PASTOR B. TENCHAVEZ, Plaintiff-Appellant, v. VICENTA F. ESCAÑO, ET AL., Defendants-Appellees.

Isabelo B. Binamira, Filemon B. Barria and Crispin D. Baizas & Associates for Appellants.

Vicente L. Faelnar, for appellee Mamerto Escaño and Mena F. Escaño.

Jalandoni & Jamir for appellee Vicenta F. Escaño.

Norberto J. Quisumbing for intervenor Russel Leo Moran.


R E S O L U T I O N


REYES, J.B.L., J.:


Not satisfied with the decision of this Court, promulgated on 29 November 1965, in the above-entitled case, plaintiff-appellant Pastor B. Tenchavez and defendant-appellee Vicenta F. Escaño, respectively, move for its reconsideration; in addition, Russell Leo Moran, whom said defendant married in the United State, has filled, upon leave previously granted, a memorandum in intervention.

Movant Tenchavez poses the novel theory that Mamerto and Mina Escaño are undeserving of an award for damages because they are guilty of contributory negligence in failing to take up proper and timely measures to dissuade their daughter Vicenta from leaving her husband (Tenchavez), obtaining a foreign divorce and marrying another man (Moran). This theory cannot be considered: first, because this was not raised in the court below; second, there is no evidence to support it; third, it contradicts plaintiff’s previous theory of alienation of affections in that contributory negligence involves an omission to perform an act while alienation to affection involves the performance of a positive act.

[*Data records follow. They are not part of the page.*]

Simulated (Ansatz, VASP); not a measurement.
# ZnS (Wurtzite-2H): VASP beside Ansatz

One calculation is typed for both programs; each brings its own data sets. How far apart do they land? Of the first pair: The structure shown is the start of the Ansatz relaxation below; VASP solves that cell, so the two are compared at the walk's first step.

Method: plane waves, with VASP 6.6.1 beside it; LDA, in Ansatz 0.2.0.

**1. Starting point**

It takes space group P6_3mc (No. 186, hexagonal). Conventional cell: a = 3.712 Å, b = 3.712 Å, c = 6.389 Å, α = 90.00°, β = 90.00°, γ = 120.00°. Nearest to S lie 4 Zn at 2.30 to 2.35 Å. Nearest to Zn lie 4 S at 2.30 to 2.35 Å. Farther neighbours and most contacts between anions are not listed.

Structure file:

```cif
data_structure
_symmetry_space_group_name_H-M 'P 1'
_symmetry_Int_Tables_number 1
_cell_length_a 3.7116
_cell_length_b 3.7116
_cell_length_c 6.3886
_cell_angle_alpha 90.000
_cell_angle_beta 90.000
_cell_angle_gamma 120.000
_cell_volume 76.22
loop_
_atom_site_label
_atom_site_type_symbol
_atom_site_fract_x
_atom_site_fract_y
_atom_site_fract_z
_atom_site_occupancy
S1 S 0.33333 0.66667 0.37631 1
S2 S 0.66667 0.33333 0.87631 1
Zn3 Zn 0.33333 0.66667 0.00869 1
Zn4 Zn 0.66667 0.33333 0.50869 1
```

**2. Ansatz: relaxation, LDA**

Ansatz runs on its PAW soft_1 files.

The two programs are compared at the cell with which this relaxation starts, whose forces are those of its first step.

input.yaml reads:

The prayer of appellant Tenchavez in his motion for reconsideration to increase the damages against Vicenta (P25,000 for damages and attorney’s fees were awarded to Tenchavez in the decision) should, likewise, be denied, all factors and circumstances in the case having been duly considered in the main decision.

In seeking a reexamination of the decision, defendant-appellee Vicenta Escaño, in turn, urges a comparison between the two marriages, stating, in plainer terms, that the Tenchavez-Escaño marriage was no more than a ceremony, and a faulty one at that, while the Moran-Escaño marriage fits the concept of a marriage as a social institution because publicly contracted, recognized by both civil and ecclesiastical authorities, and blessed by three children. She concludes that, since the second marriage is the better one, it deserves the law’s recognition and protection over the other. This is a dangerous proposition: it legalizes a continuing polygamy by permitting a spouse to just drop at pleasure her consort for another in as many jurisdictions as would grant divorce on the excuse that the new marriage is better than the previous one; and, instead of fitting the concept of marriage as a social institution, the proposition altogether does away with the social institution, the proposition altogether does away with the social aspects of marriage in favor of its being a matter of private contract and personal adventure.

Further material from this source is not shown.